September is my time of year. Summer is all very well if you’re one of those golden-haired, long-limbed types who looks heavenly in a sarong and a waist chain. But for me it’s just an endless battle against heat, direct sunlight, corpulence (chiefly my own) and biting insects. Besides, there’s nothing quite like that back-to-school feeling, the promise of a new term — and a chance to catch up with friends who have been off gallivanting all summer.
Hence one of my favourite dates in our social calendar, an annual ‘end of summer’ party in Henley. It’s a bit of a schlep on a Saturday night, but always worth it, not least because the fish and chips are excellent and the hostess divine. The Prime Minister was in attendance — not that I actually saw her. But the two shifty-looking men standing next to the buffet absorbing mini quiches and muttering to themselves were unmistakably of the security persuasion. Bless them: short of having ‘Secret Service’ tattooed across their foreheads they could not have been more obvious.

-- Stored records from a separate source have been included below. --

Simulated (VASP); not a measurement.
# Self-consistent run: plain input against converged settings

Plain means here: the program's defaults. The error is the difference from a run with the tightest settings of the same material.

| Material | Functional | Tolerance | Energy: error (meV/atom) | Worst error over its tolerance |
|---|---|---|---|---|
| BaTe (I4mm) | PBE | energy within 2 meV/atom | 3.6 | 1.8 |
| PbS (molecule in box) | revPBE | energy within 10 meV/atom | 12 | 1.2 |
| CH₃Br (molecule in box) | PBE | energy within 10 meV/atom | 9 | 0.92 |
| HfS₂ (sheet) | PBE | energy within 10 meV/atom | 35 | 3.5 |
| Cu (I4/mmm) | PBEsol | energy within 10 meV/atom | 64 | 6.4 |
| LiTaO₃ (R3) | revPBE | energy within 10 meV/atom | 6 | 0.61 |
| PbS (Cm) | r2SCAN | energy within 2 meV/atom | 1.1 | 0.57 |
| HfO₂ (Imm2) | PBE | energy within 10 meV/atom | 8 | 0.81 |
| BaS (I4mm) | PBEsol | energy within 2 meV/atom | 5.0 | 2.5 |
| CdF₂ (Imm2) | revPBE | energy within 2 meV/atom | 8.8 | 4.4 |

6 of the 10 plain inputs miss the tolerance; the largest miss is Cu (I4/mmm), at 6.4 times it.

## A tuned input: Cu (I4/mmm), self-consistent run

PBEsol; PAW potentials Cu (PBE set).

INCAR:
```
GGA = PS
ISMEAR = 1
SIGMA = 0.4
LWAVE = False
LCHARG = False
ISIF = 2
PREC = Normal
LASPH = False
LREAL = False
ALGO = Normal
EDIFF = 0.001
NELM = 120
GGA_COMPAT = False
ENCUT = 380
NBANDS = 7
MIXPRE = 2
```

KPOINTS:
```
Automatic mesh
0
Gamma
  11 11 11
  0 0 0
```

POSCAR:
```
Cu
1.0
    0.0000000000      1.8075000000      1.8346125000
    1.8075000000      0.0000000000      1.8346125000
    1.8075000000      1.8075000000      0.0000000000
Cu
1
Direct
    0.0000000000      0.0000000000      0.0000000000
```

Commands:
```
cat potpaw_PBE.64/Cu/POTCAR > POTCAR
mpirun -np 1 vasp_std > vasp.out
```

My husband being absorbed in a conversation about bees, I wandered off to find my friend Simone, who introduced me to Baroness Ruth Deech, the crossbench peer. A former principal of St Anne’s College, Oxford, she is that rare thing: an academic in favour of Brexit. This has not made her too popular in liberal circles. ‘Telling people in Hampstead you voted Leave is a bit like coming out as gay in the 1950s,’ she says. ‘Even some of your oldest friends suddenly want nothing more to do with you.’ I couldn’t have put it better myself.
One of the guaranteed highlights of this autumn is bound to be the opening of the American smash-hit musical Hamilton in November, at the Victoria Palace Theatre.